These imitations, cheap as they are, are a far greater extravagance, for their buyers, than the original model was for its buyer, for the latter came from that class where money does not count—while the former is of a class where every penny counts. The pity of it is that the young girls, who put all that they earn into elaborate lingerie at seventy-nine cents a set (the original model probably sold at $50 or $100), into open-work hose at twenty-five cents a pair (the original $10 a pair), into willow plumes at $1.19 (the original sold at $50), never have a durable or suitable garment. They are bravely ornamented, but never properly clothed. Moreover, they are brave but for a day. Their purchases have no goodness in them; they tear, grow rusty, fall to pieces with the first few wearings, and the poor little victims are shabby and bedraggled often before they have paid for their belongings, for many of these things are bought on the installment plan, particularly hats and gowns. Under these circumstances, it is little wonder that one hears, often and often among their class, the bitter cry, "Gee, but it's hell to be poor!"—that one finds so often assigned by a girl as the cause of her downfall, the natural reason—"Wanted to dress like other girls"—"Wanted pretty clothes."
This habit of buying poor imitations does not end in the girl's life with her clothes. When she marries, she carries it into her home. Decoration, not furnishing, is the keynote of all she touches. It is she who is the best patron of the elaborate and monstrous cheap furniture, rugs, draperies, crockery, bric-a-brac, which fill the shops of the cheaper quarters of the great cities, and usually all quarters of the newer inland towns.
Has all this no relation to national prosperity—to the cost of living? The effect on the victim's personal budget is clear—the effect it has on the family budget, which it dominates, is clear. In both cases nothing of permanent value is acquired. The good linen undergarments, the "all wool" gown, the broadcloth cape or coat, those standard garments which the thrifty once acquired and cherished, only awaken the mirth of the pretty little spendthrift on $8 a week. Solid pieces of furniture such as often dignify even the huts of European peasants and are passed down from mother to daughter for generations—are objects of contempt by the younger generation here. Even the daughters of good old New England farmers are found to-day glad to exchange mahogany for quartered oak and English pewter for pressed glass and stamped crockery. True, another generation may come in and buy it all back at fabulous prices, but the waste of it!
This production of shoddy cloth, cotton laces, cheap furniture, what is it but waste! Waste of labor and material! Time and money and strength which might have been turned to producing things of permanent values, have been spent in things which have no goodness in them, things which because of their lack of integrity and soundness must be forever duplicated, instead of freeing industry to go ahead, producing other good and permanent things.

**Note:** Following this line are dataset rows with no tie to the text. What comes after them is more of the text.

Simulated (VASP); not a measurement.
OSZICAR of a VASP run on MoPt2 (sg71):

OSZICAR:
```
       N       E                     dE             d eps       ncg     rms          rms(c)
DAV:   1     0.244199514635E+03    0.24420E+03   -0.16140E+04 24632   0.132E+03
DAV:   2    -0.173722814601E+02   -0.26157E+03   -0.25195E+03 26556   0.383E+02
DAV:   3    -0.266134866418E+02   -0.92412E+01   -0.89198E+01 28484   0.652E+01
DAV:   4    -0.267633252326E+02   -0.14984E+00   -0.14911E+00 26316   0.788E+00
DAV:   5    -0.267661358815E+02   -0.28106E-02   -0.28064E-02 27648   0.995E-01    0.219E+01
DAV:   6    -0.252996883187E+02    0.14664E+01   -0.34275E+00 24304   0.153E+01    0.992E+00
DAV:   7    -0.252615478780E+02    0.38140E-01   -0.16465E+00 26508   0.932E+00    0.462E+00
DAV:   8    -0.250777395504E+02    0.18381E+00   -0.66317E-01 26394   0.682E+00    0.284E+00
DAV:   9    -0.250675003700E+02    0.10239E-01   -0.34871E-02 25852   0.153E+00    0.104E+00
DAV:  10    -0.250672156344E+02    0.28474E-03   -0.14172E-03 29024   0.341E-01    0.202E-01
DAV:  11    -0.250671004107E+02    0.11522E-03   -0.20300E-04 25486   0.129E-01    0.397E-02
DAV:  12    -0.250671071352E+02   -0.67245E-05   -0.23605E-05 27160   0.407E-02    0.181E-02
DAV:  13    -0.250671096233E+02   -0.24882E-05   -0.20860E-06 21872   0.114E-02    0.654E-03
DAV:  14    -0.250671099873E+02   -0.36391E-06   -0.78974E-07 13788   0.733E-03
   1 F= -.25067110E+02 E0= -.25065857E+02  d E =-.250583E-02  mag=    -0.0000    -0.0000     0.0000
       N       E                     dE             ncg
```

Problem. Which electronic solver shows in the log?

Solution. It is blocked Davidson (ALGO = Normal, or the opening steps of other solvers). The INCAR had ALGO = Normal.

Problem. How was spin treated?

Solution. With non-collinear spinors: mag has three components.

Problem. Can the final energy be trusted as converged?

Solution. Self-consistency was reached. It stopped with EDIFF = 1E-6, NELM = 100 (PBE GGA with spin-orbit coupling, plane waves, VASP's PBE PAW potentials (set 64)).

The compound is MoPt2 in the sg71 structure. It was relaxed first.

What it all amounts to is that the instinct for ornament has gotten the upper hand of a great body of American women. We have failed so far to develop standards of taste, fitness, and quality, strong, sure, and good enough effectually to impose themselves. There is no national taste in dress; there is only admirable skill in adapting fashions made in other countries. There is no national sense of restraint and proportion. It is pretty generally agreed that getting all you can is entirely justifiable. There is no national sense of quality; even the rich to-day in this country wear imitation laces. The effect of all this is a bewildering restlessness in costume—a sheeplike willingness to follow to the extreme the grotesque and the fantastic. The very general adoption of the ugly and meaningless fashions of the last few years—peach-basket hats, hobble skirts, slippers for the street—is a case in point. From every side this is bad—defeating its own purpose—corrupting national taste and wasting national substance.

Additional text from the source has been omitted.